This is the arch-rival of Unix+C, and also one of his best CS friends (GNU Emacs it's still there, and it was widely used on Unixen, among reusing GNU (Unix clone) tools).
If this is up your alley, Ideas That Created the Future[1] has like 40 more, decent introductions to their ideas, and provides a sort of thematic throughline from Aristotle to the modern computer science.
I think any list like this has to include:
"Time, clocks, and the ordering of events in a distributed system" By Lamport also, in almost any networked system having strict ordering is fantastically useful. And of course how could we also forget "The Byzantine generals problem".
I guess if we all add our favourite papers, we’ll end up with a very long list indeed. My own additions:
As we may think by Vannevar Bush, and then something on Project Xanadu. There doesn’t seem to be any foundational paper on the latter, but there is Ted Nelson’s book Literary Machines.
We have Shannon's "Communication Theory of Secrecy Systems" as arguably the beginning of modern cryptography and then Diffie & Hellman's "New Directions in Cryptography" which first introduced public-key cryptography.
BTC is just combining all the past research into an application, which has it's own place but sadly not here. You might wanna read this [0] for all the past ideas that satoshi took
I'm not so sure. In my (under-read) mental model, blockchain takes you from fail-stop fault-tolerance (a la Paxos) to Byzantine fault-tolerance, i.e. how do you compute in a massively distributed system when no node has any reason to trust any other node.
Especially the Codd paper (what if Codd had died in World War 2?) makes me wonder: What are the non-obvious (kind of arbitrary even) yet extremely helpful concepts that no one has thought of or that didn't find the resonance that they should have?
I mean widely useful things, maybe not very obvious things, that no one has thought of yet or that are rotting in obscurity. If Codd hadn't basically invented relational databases, would we even know what we're missing?
For example: Rust took a bunch of ideas from some research languages that one guy did 1-3 decades ago at the time. These ideas have probably always been good and useful, but they weren't put to use, not all of them at least.
I would add "On the Criteria to Be Used in Decomposing Systems into Modules" (1972, ~7800 citations) by Parnas, though more software engineering than computer science in a strict sense.
Not a single woman?
No Barbara Liskov - Programming with abstract data types?
No Grace Hopper - The education of a computer?

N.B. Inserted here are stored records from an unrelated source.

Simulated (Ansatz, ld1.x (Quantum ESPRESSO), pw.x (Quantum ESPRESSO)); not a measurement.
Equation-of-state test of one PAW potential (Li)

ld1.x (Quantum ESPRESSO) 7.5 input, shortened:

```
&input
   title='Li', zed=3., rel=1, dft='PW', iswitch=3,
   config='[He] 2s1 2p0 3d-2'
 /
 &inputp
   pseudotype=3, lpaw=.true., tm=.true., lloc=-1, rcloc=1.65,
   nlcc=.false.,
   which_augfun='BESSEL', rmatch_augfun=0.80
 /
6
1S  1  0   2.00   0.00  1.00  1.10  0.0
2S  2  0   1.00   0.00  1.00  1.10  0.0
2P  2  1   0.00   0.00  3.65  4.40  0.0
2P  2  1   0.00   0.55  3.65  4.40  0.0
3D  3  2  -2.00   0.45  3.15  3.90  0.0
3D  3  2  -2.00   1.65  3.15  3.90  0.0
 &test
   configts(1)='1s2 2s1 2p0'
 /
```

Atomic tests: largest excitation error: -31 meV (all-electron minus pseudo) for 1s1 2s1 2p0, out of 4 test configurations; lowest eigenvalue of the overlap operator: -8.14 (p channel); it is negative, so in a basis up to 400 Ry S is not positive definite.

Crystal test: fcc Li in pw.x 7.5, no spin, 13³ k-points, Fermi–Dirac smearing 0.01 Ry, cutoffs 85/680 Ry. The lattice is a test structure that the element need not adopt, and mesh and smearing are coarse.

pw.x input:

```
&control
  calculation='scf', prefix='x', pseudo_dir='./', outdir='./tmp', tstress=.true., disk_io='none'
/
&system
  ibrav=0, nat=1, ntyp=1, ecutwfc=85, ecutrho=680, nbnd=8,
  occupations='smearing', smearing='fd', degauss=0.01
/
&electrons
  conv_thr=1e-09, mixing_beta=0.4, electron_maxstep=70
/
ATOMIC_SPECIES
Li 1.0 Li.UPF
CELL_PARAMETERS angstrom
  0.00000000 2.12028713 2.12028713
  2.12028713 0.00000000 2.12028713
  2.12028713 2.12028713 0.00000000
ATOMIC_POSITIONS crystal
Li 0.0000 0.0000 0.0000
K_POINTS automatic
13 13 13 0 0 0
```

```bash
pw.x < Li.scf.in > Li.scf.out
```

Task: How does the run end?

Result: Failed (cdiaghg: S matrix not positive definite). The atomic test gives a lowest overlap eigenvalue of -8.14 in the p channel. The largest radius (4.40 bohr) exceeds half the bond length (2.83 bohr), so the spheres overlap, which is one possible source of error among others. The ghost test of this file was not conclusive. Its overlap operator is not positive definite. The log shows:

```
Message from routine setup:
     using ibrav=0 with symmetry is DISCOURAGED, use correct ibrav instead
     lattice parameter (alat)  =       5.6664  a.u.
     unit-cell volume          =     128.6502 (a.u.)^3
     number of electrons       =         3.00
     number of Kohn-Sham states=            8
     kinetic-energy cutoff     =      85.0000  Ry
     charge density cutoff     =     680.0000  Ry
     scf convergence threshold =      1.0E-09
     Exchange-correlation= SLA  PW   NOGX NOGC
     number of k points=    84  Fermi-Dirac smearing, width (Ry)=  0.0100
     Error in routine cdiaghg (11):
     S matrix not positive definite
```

No Frances Allen - Program optimization?
Should the work of women be on that list for the sole reason that they are women? There are many more men who have written papers far influential than the ones you've mentioned yet they didn't make the list. If you believe in equality, then you have to believe that the work of people who happen to be women can compete on their own merit. The absence of women in that list isn't necessarily evidence of bias as implied in your remark.
I'd put Liskov's Programming with abstract data types up against any of them. Fran Allen's work was so fundamental it's hard to find compiler stuff that doesn't build on her work.
You asked for "citations", the thread is literally filled with references to them. How is it not bad faith to have to prove to you things that you can easily check for yourself?
You misunderstood the request. Your original comment was claiming that there were many papers far more influential than any of the papers named that were by women. I was requesting evidence of this influence. In response you say that what, all of the references filling this thread are more influential than say Liskov or Allen? If not all, which ones?
The original comment you were responding to was pointing out that none of the papers listed were by women, and suggested several that were that are undeniably influential. Perhaps you think they aren't because you haven't read them, or presumably even heard of them?
I don’t think representation needs to be a thing for a personal list on a blog. Government? Absolutely. Corporate? maybe. That said, of course there have been many critical female contributions in the field. However, it’s also a numbers game since CS academia has been very gender/sex lopsided to this day. So production would represent that (sad) reality.
Ha, me too! When the first title included Entscheidungsproblem I thought this would be intellectual edgelording. But, this is a legit list.
Of course, you can't do justice to the entire field with such a short list. Two papers on web but none on graphics, e.g. But it's a fine reading list for sure.
Come on, we now have systems that can believably answer arbitrary questions in human language. This is literally what I dreamed of when I got into computing like 25 years ago, and would be considered science fiction only 5 years ago. As a side effect, entire tasks as important as machine translation and summarization have pretty much been solved for major languages.
Regardless of whether you buy the full hype or you think they're just stochastic parrots, I think it more than qualifies to make the second list (and probably the first, but I get that there's no perspective to be so sure about that).
The paper itself (as a paper, i.e. an explanation of the underlying results) is quite bad, by the way. It's better to learn about Transformers from one of the many good blog posts. But that doesn't detract from its influence.
And this seems to be a cool course: https://canvas.harvard.edu/courses/34992/assignments/syllabu... > This course examines papers every computer scientist should have read, from the 1930s to the present. It is meant to be a synthesizing experience for advanced students in computer science: a way for them to see the field as a whole, not through a survey, but by reliving the experience of its creation. The idea is to create a unified view of the field of computer science, for students who already know something about it, by replaying its entire evolution at an accelerated frame rate.